Joshua Reviews Andrew Haigh’s 45 Years [Theatrical Review]

45 Years

February 6, 2015. Seemingly just another random day in the early moments of a new year, but when you’re a film like Andrew Haigh’s 45 Years, it’s just the beginning of what ultimately became nearly a year long road from festival to festival. After becoming the UK’s first £1m day and date release earlier this year, Haigh’s new picture finally arrives in US theaters this week, and is not just a reminder as to how talented this young filmmaker is, but also that his voice is as powerful and important as there is in today’s cinematic landscape.

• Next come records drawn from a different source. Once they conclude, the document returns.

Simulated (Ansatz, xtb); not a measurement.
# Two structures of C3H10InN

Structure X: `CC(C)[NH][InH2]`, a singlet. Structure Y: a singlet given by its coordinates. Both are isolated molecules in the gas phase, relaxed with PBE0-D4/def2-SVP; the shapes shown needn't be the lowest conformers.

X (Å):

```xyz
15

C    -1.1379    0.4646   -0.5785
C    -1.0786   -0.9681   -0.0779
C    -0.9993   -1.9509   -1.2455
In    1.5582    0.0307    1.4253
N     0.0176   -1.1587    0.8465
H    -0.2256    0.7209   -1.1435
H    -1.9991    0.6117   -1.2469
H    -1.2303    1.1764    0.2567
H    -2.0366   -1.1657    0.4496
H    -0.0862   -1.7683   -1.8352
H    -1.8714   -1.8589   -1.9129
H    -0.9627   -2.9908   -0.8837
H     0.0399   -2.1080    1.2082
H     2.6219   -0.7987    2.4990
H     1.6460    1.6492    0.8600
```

45 Years is a decidedly different venture from his last feature, the brilliant Weekend, but proves once again that few filmmakers have as potent a handle on relationships as he. The film garnered awards for its two stars, Charlotte Rampling and Tom Courtenay, who portray a couple anticipating their 45th wedding anniversary. Kate and Geoff Mercer are a retired English couple who live near a small village, passing their days hand in hand. Everything changes, however, when news arrives that the body of an ex-girlfriend of Geoff’s has been discovered preserved in a block of ice in the Swiss Alps, where the two were vacationing nearly five decades prior. A quiet, melancholic, small scale picture, 45 Years goes from a slice of life drama into something that is as human as it is genuinely emotionally rich. Avoiding the type of grand emotional beats of most melodramas, this sticks closer to the vest, mining minor moments as richly as it does a gesture or a facial expression.

This is an actor’s showcase, and features two of the best performances of 2015. Leading the pair here is without a doubt Charlotte Rampling, giving one of her career-best performances. The moments shared between both Courtenay and Rampling have much of the bigger beats, but the film breathes in the moments where Rampling shoulders the weight. Again, admittedly a small scale picture, the film is a beautiful meditation on the secrets kept over the span of a relationship, and the chasms that they help foster between one another, and Rampling’s performance as the one on the wrong end of a possibly relationship-threatening secret is one of true, pure beauty. She is at times brazenly strong and at others full of confusion and fear, all amounting to a final sequence that is without a doubt the year’s best ending, and one of the most emotionally rich finales in ages. Courtenay himself is also great, and the scenes they share together are, including the final sequence, the film’s highlights. A sex scene is a real insight into the tone and mood of this picture, a moment of pure emotional bliss that is both breathtakingly rich and human and utterly melancholic. Relationships are built on seemingly minor moments, and seemingly minor secrets, when allowed to fester for decades, become the tools by which they are threatened most by, and this film is a definitive look into that very ideal.

Weekend and 45 Years don’t share much in common either narratively or thematically, but director Andrew Haigh is very much proving to not only be a capable filmmaker, but one with true autuerist tendencies. Besides his interest in seemingly minor moments shared between two people in love or trying to kindle love, aesthetically these two films share similar usage of the frame. As seen in some of the film’s earlier sequences, the camera is set further back from the action, isolating the actors within their world, almost as if we the viewers are just interested in engaging with these lives in the broadest sense. Not so much voyeuristic, as that would imply something lascivious at its core, Haigh’s frame is matter of fact, never shying away from ugly moments of humanity or humane moments of beauty. This is a film inherently about the damaging nature of secrecy, and for a performance like Courtenay’s to leave the viewer at arm’s length would feel out of place if it weren’t for both the picture’s central theme as well as Haigh’s attempt at keeping us the viewer at arm’s length. Haigh lingers on Rampling’s face, a canvas for him to tell the film’s true story. He allows the camera to catch Rampling’s Kate as she becomes more suspicious of the man she loves, tries to pick his brain for answers, and ultimately tries to weigh if this is a relationship with a future, and has an assured enough hand in knowing when to pull away or when to bring us directly into this world.

While it’s taken a few moments for this film to finally show up in US theaters, it’s not only a perfect bit of holiday counterprogramming for those sick of grand Hollywood fare nearing billions of dollars in box office grosses, but also simply one of the year’s very best films. Driven by two performances and a directorial effort that will all hopefully garner attention as we further along this awards season, 45 Years is a powerful and profound bit of storytelling.